With startling congruence, the concert started with an overhead view of a pair of identical marimbas placed in parallel formation in the museum’s main atrium that echoed Mark’s photo of teenaged Lakeasha and Takeasha Edwards reproduced in the Art of Élan printed program. From opposite sides of the atrium entered percussionists Fiona Digney and Andy Watkins to execute with fleet, understated prowess Steve Reich’s 1996 “Nagoya Marimbas.” This spellbinding etude presents Reich at his most charming and sophisticated and set an uplifting tone for the entire concert.
Brazilian composer Marcos Balter’s “Pessoa” for two bass flutes provided an unusual twin performance. Rose Lombardo confidently navigated Balter’s stream of seemingly tentative abstract motifs that gradually gather momentum and focus to be joined by a second bass flute part that had been recorded earlier by Claire Chase. Soon the visible flute and the invisible flute engage in agitated competition, only to fade away to Lombardo’s delicate incantations. Although the bass flute is rarely heard in a solo role, Lombardo’s rich vibrato and gentle flutter-tonguing brought out its winning traits. The trio of “Pessoa” musicians represents a significant San Diego intersection: Lombardo is the San Diego Symphony’s Principal Flutist and regular Art of Elan musician; San Diego native Claire Chase has become one of New York City’s premier contemporary music performers, and Balter has been recently added to the UC San Diego’s music faculty. I predict we will be hearing much more of his music in the near future.
Theodosia Roussos excelled in her twin roles as singer and English Horn virtuoso in Albert Behar’s “Those Quiet Evenings.” Underscored by a digital score of muted, sustained clusters, Roussos alternated between vibrant, sensuous instrumental phrases and an equally mysterious vocalise. To this exotic modal cantillation Roussos brought her velvety English Horn timbre and burnished vocal technique.
The music of Jacob Druckman, one of the giants of the American avant-garde of the last century, is always full of delightful surprises, and his 1986 “Reflections on the Nature of Water” is one of the classic modernist solos for marimba. James Beauton chose three movements of this work, and two of the movement titles—Profound and Restlessness—aptly describe the mood of Druckman’s work, which Beauton delivered with exquisite, highly detailed technical mastery. Given the title of Druckman’s piece, Hatmaker staged the performance in front of two of the museum’s gorgeous paintings—one of the busy Venetian lagoon and the second a wide river in a bucolic setting. We were invited to reflect on both the nature of water and water in nature.

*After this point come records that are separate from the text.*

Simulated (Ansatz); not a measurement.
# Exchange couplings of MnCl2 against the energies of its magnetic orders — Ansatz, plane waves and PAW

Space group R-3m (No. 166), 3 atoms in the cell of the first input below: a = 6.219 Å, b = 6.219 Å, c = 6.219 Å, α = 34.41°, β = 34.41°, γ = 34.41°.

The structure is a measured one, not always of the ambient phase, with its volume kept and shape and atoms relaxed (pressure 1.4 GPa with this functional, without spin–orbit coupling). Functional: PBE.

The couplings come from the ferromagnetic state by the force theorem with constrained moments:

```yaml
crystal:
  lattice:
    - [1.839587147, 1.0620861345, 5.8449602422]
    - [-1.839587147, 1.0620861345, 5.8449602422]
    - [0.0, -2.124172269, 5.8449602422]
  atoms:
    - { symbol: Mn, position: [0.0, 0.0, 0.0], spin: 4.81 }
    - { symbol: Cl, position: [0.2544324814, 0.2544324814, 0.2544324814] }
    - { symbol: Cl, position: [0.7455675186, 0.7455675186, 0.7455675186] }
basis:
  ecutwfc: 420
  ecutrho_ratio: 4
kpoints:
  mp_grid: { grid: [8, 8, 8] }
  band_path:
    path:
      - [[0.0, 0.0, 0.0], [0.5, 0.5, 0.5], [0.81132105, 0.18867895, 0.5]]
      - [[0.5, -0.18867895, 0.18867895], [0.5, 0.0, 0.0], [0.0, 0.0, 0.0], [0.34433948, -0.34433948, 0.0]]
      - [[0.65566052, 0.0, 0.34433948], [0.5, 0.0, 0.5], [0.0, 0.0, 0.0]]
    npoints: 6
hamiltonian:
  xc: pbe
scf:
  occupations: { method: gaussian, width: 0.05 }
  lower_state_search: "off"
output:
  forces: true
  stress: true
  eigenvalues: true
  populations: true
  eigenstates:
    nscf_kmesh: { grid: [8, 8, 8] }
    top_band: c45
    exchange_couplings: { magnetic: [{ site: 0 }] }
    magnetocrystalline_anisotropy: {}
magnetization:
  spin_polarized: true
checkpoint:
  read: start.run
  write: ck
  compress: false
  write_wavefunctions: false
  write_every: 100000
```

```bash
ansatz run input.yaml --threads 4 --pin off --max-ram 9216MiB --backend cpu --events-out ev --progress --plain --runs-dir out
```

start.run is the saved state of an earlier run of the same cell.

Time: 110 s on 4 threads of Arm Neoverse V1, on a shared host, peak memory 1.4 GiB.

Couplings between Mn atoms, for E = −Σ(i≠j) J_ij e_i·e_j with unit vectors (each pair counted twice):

Art of Élan embraces standard repertory with equal ardor as it relishes the new, so Anne-Marie Dicce-Valenzuela’s suave aria “Lascia ch’io pianga” from G. F. Handel’s early opera Rinaldo complemented the contemporary offerings that preceded it. Staged in the museum’s hall of imposing Spanish Baroque paintings, the soprano’s graceful arcs of Handel’s strains, the piquant murmur of from harpsichord’s progressions so expertly delivered by Ruben Valenzuela, and the comforting bass line of Alex Greenbaum’s cello amply conjured the flourish of 18th-century elegance–even as we relied on our 21st-century technology to access it.
Saving the most dramatic presentation for the concert’s climax, violinist Kate Hatmaker, standing alone in the center of the museum atrium, tore into Jessie Montgomery’s pulsing Rhapsody No. 1 for Violin . From the second floor, Disco Riot, dancers Zaquia Mahler Salinas, Lauren Christie, and Desire Cuizon, swooped down the museum’s grand stairway, creating a vibant legion of ecstatic dervishes that twirled to Montgomery’s vivid moto perpetuo figures.